Reliving historic Greensboro Four sit-in
Civil rights activist Jibreel Khazan to speak at Wheaton
Jibreel Khazan, a civil rights activist and a former member of the Greensboro Four, will present a lecture at Wheaton College on Monday, Feb. 24, at 6 p.m., in the Holman Room in Mary Lyon Hall.
The Greensboro Four was a group of African American North Carolina A&T State University students who sat at the Woolworth’s department store lunch counter in Greensboro, N.C., and politely requested service. It was Feb. 1, 1960, and the lunch counter’s staff maintained a policy of serving only white people.
The staff refused service and asked the students to leave. However, Khazan (at that time known as Ezell Blair, Jr.) and the students passively continued to sit at the counter until the store closed, an action that, repeated over the course of a week, eventually drew hundreds of people and the attention of the mass media.

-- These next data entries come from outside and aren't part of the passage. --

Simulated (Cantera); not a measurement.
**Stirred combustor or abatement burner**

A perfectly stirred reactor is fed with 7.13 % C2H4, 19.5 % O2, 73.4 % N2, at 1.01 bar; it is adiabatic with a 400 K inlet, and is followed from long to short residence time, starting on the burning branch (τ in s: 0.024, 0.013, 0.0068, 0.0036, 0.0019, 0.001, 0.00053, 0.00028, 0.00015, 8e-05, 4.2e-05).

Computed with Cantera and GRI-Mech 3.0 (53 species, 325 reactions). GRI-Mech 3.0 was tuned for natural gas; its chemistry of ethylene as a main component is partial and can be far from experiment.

Police who arrived on the scene were unable to arrest the participants due to the nonviolent nature of the protest. After the Greensboro sit-ins, similar protests spread rapidly throughout the American south.
Denyse Wilhelm, associate dean of studies and sophomore class dean, invited Khazan to speak at Wheaton after having interacted with him at several community events in New Bedford, where he has lived since 1965. She said she hopes his lecture will contribute to the ongoing dialogue on campus about the need to increase understanding and acceptance of differences.
“ His proximity to Wheaton offers the campus community a once-in-a-lifetime opportunity to meet and hear from one of four students who took action because they believed in equality,” said Wilhelm. “Many of our students are involved in activities that affect social change and are seeking inspiration to expand their efforts, both locally and globally.”
Khazan’s lecture will focus largely on the people who inspired him to take the actions he did, his concern for his family and fellow students during the sit-in, and how he felt after the event. He also plans to discuss activism and the continued work that needs to be done to promote equality around the world.
Khazan received a bachelor’s of science degree in sociology from North Carolina A&T State University and also studied at Howard University Law School, University of Massachusetts-Dartmouth and the New England Conservatory of Music.
Unable to find work after the sit-ins, Khazan decided to relocate to New Bedford because of its history as the place where Frederick Douglass escaped from slavery through the Underground Railroad. In 1968, Khazan joined the Islamic Center of New England and changed his name.
In addition to lecturing, he currently works as a counselor and teacher of people with developmental disabilities. He has also worked for a number of nonprofits, including the American Federation of Labor–Congress of Industrial Organizations, the largest federation of unions in the United States, where he was a programming coordinator.
Dean Wilhelm said she hopes that students will take away from the lecture “that each voice, particularly those of students, is important and can impact lasting change.”